Bloody Daddy, Ali Abbas Zafar’s Hindi-language remake of the French production Nuit Blanche (2011), is being streamed for free on JioCinema. Zafar and co-writer Aditya Basu tweak the source material to suit Indian sensibilities while retaining the original’s amoral approach and seriocomic tone. Most of the laughs are generated by the banter between Sikandar and Hamid (Sanjay Kapoor), the intended buyer of the stolen drugs, but these humorous interludes are few and far between.

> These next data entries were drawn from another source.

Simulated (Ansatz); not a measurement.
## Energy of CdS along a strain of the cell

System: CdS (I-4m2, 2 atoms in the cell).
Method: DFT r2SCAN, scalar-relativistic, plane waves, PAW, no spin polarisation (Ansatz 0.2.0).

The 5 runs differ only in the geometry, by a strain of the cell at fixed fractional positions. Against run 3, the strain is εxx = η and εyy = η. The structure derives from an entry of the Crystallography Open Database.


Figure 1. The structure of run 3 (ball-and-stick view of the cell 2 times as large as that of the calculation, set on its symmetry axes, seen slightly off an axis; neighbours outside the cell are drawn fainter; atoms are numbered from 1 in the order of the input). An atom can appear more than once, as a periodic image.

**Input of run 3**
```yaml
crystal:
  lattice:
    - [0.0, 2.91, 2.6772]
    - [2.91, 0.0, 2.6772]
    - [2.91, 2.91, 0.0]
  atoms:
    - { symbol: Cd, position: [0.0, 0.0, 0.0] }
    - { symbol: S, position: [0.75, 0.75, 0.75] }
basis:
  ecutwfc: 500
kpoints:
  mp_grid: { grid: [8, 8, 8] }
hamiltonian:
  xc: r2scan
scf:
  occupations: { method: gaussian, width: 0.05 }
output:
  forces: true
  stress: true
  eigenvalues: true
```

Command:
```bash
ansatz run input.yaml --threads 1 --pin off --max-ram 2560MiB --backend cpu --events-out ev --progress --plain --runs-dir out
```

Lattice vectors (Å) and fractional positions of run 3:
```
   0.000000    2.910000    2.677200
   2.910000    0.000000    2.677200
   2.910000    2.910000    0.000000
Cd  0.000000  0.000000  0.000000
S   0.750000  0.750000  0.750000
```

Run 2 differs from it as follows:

There’s plenty of cocaine floating around, but not enough speed. The plot is still being set up nearly halfway through, leaving us enough time to marvel at costume designer Anshu Jain’s impeccable styling and Marcin Laskawiec’s sexy, sleek cinematography. Just like Sumair makes up things as he goes along, the film darts from momentum to slumps, fast-paced action to lengthy preludes to the next round of bone-crunching promised by the title.

A committed cast keeps a strictly serviceable film in play. Shahid Kapoor deftly channels some of the energy of his character Charlie from Kaminey and a great deal of Kabir Singh from the film of the same name. Ronit Roy Bose and Sanjay Kapoor have a blast, even though their characters are too slow on the uptake to be taken seriously as ruthless drug lords or even regular businessmen. Perhaps it’s all that product in the air. Mayhem breaks out in parts of the hotel but everyone else simply carries on.